- Edit (TBD)
Description
This is the short but stunning overhanging arête uphill of the slab routes. Easy climbing past 3 bolts reaches the base of the arête. Step around the arête to the left to a series of apish moves, mostly on second-knuckle holds, past 4 more bolts to chains. A bit crumbly, but it’ll continue to clean up with traffic. 7 bolts, 2 for chains.

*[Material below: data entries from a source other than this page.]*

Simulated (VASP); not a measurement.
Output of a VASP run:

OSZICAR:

Note on the FA/name: As mentioned on the area page, this is one of the lines that was bolted by an unknown party, apparently many years ago, and that doesn’t appear in any known guides. When we first visited the crag, tied on to this route’s first bolt was a moss-covered piece of sling, that when untied revealed the sling was originally red. Since this assumed “red tag” was discolored and covered by moss, and blinded by our unquenchable thirst for glory, we ignored it and dropped a rope on the line to see whether the bolts and rock were sound. The rock was pretty nasty, but the worst was remedied by a combination of prying and flailing, and the moves were eventually strung together. Given the route’s mystery, the “FA” and "real" name remain unknown until the FA party steps up. The bolts seem to be in good shape, and are fairly close together; but it would be comforting to learn the length of the studs if anyone might know. Big kudos to the original developers for their vision and obvious hard work in equipping the route, and apologies if any offense has been taken.
Location
The major arête on the crag.
Protection
Draws. If setting up a sling-shot top rope, very long slings may be warranted for clearing the lip of the arête.